Download original document: “Renewables, land use, and local opposition in the United States”
Author: Renewable Energy Foundation
2019 was the tenth year in which British wind farms have received constraint payments to reduce their output because of electricity grid congestion. There has been a total of £649 million paid out over the decade for discarding 8.7 TWh of electricity. To put this in context, this quantity of energy would be sufficient to provide 90% of all Scottish households with electricity for a year.
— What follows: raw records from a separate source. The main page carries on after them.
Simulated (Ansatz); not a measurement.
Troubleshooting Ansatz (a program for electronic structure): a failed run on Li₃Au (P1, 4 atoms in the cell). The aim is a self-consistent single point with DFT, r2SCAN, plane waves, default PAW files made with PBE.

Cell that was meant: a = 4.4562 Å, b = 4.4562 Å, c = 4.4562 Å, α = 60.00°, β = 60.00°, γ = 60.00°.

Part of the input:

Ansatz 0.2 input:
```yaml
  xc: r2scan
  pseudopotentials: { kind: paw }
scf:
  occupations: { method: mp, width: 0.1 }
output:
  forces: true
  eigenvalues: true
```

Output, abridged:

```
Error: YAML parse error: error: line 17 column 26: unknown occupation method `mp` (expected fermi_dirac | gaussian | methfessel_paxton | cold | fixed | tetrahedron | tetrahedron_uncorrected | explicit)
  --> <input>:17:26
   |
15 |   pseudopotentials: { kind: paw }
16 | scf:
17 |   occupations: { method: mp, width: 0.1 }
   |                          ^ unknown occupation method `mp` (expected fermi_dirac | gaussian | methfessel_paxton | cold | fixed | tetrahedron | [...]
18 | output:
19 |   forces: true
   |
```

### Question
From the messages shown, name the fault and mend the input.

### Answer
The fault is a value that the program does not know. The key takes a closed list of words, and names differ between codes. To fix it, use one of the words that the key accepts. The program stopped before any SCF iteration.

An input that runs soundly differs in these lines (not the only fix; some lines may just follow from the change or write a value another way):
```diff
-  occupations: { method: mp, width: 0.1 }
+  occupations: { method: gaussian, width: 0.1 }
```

Because of a rapid growth in wind farms, particularly in Scotland, the total paid has tended to increase year on year in spite of grid reinforcements and new grid lines such as the £1 billion Western Link from Hunterston to Deeside, which was built specifically to export wind power from Scotland to English and Welsh consumers. Figure 1. displays this trend, showing payments rising from £174,000 in 2010 to a new record cost of more than £139 million. The quantity of electricity discarded in 2019 was also a new record at 1.9 TWh.
Scottish onshore wind farms are far and away the largest beneficiaries of constraint payments, receiving 94% of the total in 2019, and approximately the same proportion averaged over the last ten years (see Figure 2). Scottish onshore wind received nearly £130 million in 2019, and more than £607 million over the decade. The remaining 6% of payments has largely gone to English offshore wind farms, with smaller fractions for Welsh onshore and Scottish and Welsh offshore wind farms. No English onshore wind farms have received constraint payments via the Balancing Mechanism.
The number of Scottish windfarms receiving constraint payments has increased from three in 2010 to sixty-eight in 2019. The largest increase in wind farm numbers occurred in 2017, when eighteen new windfarms received constraint payments for the first time.
Of the sixty-six onshore wind farms in Scotland receiving constraint payments over the decade, two large windfarms – Whitelee and Clyde – received nearly a third of the decade’s total, taking £108 million and £80 million respectively. The animated bar chart (Figure 4) shows how the costs of constraints to windfarms have accumulated over the decade from a slow start in 2010 when payments were made on only three days, increasing to eighty-two days in 2011, with a peak in 2017 when constraint payments were made on 244 days of the year. Wind farm constraint payments were made on 229 days of 2019.
It is perhaps unsurprising that Whitelee, being the largest UK onshore wind farm and one of the earliest entrants into the constraint market, has received the largest constraint payment total. However, recent years have seen newer and smaller wind farms overtaking Whitelee, suggesting that the sites currently being chosen for wind farm development are in locations with poorer grid connection. Whether this is a deliberate choice, designed to maximise average earnings per MWh generated, is open to debate.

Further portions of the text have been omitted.